Justice is not a consequence, since we cannot ascend to another more elevated principle; and duty is not, rigorously speaking, a principle, since it supposes a principle above it, that explains and authorizes it, to wit, justice.

Moral truth no more becomes relative and subjective, to take for a moment the language of Kant, in appearing to us obligatory, than truth becomes relative and subjective in appearing to us necessary; for in the very nature of truth and the good must be sought the reason of necessity and obligation. But if we stop at obligation and necessity, as Kant did, in ethics as well as in metaphysics, without knowing it, and even against our intention, we destroy, or at least weaken truth and the good.[223]

Obligation has its foundation in the necessary distinction between good and evil; and is itself the foundation of liberty. If man has duties, he must possess the faculty of fulfilling them, of resisting desire, passion, and interest, in order to obey law. He ought to be free, therefore he is free, or human nature is in contradiction with itself.
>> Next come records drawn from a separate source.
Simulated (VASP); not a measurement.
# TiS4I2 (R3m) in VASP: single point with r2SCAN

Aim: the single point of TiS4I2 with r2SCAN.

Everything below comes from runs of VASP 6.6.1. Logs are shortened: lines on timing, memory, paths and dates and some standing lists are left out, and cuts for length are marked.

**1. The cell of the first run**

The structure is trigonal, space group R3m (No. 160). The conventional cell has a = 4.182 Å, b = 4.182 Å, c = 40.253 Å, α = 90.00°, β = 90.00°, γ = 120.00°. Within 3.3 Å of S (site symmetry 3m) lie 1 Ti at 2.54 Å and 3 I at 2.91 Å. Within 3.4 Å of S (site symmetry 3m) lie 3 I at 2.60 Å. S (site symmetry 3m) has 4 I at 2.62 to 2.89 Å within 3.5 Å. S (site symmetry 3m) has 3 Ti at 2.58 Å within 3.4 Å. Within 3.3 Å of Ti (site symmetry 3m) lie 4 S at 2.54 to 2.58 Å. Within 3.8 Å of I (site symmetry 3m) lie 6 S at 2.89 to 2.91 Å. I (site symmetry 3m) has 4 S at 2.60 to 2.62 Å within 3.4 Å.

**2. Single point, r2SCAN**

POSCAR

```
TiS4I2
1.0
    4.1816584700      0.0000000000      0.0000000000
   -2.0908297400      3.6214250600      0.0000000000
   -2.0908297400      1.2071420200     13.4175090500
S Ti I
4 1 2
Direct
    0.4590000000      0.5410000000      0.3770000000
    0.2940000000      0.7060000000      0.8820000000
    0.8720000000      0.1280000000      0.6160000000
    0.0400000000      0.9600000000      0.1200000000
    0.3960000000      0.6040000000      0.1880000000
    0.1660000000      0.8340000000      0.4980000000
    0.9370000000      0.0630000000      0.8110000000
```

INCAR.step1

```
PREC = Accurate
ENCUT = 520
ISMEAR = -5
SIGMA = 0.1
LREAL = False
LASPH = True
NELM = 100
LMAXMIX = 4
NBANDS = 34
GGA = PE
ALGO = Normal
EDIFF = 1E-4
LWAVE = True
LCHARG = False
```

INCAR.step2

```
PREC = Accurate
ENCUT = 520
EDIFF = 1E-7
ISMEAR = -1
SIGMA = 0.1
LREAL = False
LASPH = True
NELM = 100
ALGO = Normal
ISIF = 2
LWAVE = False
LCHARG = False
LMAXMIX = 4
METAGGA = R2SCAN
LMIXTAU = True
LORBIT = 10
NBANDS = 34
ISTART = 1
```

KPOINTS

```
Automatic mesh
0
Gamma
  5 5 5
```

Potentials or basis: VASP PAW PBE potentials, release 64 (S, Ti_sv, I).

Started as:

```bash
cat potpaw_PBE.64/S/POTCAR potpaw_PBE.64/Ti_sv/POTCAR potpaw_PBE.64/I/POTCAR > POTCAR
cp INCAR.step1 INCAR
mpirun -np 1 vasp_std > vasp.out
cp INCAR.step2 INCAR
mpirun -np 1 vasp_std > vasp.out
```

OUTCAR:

The direct certainty of obligation implies the corresponding certainty of liberty.

This proof of liberty is doubtless good; but Kant is deceived in supposing it the only legitimate proof. It is very strange that he should have preferred the authority of reasoning to that of consciousness, as if the former had no need of being confirmed by the latter; as if, after all, my liberty ought not to be a fact for me.[224]

Empiricism must be greatly feared to distrust the testimony of consciousness; and, after such a distrust, one must be very credulous to have a boundless faith in reasoning. We do not believe in our liberty as we believe in the movement of the earth. The profoundest persuasion that we have of it comes from the continual experience that we carry with ourselves.

Is it true that in presence of an act to be done I am able to will or not to will to do it? In that lies the whole question of liberty.

Let us clearly distinguish between the power of doing and the power of willing. The will has, without doubt, in its service and under its empire, the most of our faculties; but that empire, which is real, is very limited. I will to move my arm, and I am often able to do it,--in that resides, as it were, the physical power of will; but I am not always able to move my arm, if the muscles are paralyzed, if the obstacle to be overcome is too strong, &c.; the execution does not always depend on me; but what always depends on me is the resolution itself. The external effects may be hindered, my resolution itself can never be hindered. In its own domain, will is sovereign.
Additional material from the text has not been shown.